By Bill Scott, President, StoreReport LLC
In September of 2010, nearly six years ago, Convenience Store Supply Chain Management was launched. In less than six years we have grown from one member to 15,777 members (as of this writing). If each of our members owned a convenience store, we might be considered the largest chain of convenience stores in the world.
Last week, I had a meeting with a couple of great guys who are invested in the convenience store industry, and just as I suspected, convenience stores in America share identical issues, and most can be solved starting with the proper management of inventory. All c-stores, no matter how large or small, continue to be hampered by twice the inventory needed to meet customer service level, and that adds up to about $4.5 Billion in non-producing stock nationwide.
If every item in convenience stores is supposed to be creating a profit, or causing other items to produce a profit, the current situation reminds me of an assembly line with half of the workers on break. Adding to that, the costs involved in running the stores, including salaries, insurance, employee theft and competition… it’s a wonder that any serious investor would have anything to do with them.
Convenience store operators are obviously spending a great deal of time searching the Internet for advice and ideas to increase sales and profits, as well as ideas on how to solve employee issues and inventory concerns. They are coming at the problem from every angle possible. Should I put in a food service? Should I open more stores, or shut some down? Should I increase wages or lay off workers? Why is it so hard to compete? And of course the most popular questions: How do I get into this business? Where do I get financing? How do I get started?

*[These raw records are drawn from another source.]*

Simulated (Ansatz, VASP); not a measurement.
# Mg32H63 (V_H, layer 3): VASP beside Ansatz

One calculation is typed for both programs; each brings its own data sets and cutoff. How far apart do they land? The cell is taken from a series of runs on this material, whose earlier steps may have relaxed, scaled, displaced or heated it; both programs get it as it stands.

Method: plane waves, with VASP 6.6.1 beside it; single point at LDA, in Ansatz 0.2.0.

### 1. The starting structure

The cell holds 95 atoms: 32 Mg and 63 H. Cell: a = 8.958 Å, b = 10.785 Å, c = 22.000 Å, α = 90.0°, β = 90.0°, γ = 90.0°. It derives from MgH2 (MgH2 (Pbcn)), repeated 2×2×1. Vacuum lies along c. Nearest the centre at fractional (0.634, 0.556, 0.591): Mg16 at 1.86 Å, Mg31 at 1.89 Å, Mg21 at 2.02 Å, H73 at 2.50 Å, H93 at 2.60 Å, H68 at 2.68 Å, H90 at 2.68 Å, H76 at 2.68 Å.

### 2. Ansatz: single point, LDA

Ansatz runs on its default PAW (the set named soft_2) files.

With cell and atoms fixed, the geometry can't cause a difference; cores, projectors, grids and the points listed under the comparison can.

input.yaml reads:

What comes first, the chicken or the egg?
Nothing can be substituted for a business plan. Starting any kind of enterprise without one is like going hunting in the dark. If you fire enough bullets you are bound to kill something, and hopefully it will be something you can eat. But thousands of people start businesses every day with the goal of making enough money to pay for dinner, and eight out of 10 of them run out of bullets and starve.
Social Media is a tool to both promote your business properly and solve your business problems, but if it’s not used properly you won’t get either. The question is, how do you do it?
How did we do it?
Of course, we could not have been successful without the help and encouragement of others. Notwithstanding the participation we have received from our dedicated members and fellow administrators, it would be unfair if I failed to mention the advice and the inspiration I received from the many Internet gurus who taught me by example, the true secrets of Social Media Branding.
Why is this significant?
It’s important because very few companies and organizations are making the best use of the world’s most powerful, and the most effective tools for branding. Branding is NOT the same as advertising, and confusing the two actions can lead to a fatal mistake. If I was pressed to find a correlation between branding and traditional advertising, it would fall more in line with a specific form of advertising better known as “institutional advertising.”
In this type of promotion, the buyer is rarely persuaded to take immediate action, but is gently acclimated over time to take a favorable position toward the company being promoted. In this situation, asking the customer to buy, visit, vote or participate, spoils the intent of the program entirely. In order for institutional advertising to be effective, great care must be taken to ensure the consumer does not have the sense that he or she is being solicited. Keeping this in the forefront of your thoughts, remember the adage, ‘No one wants to be sold, but everyone LOVES to buy.’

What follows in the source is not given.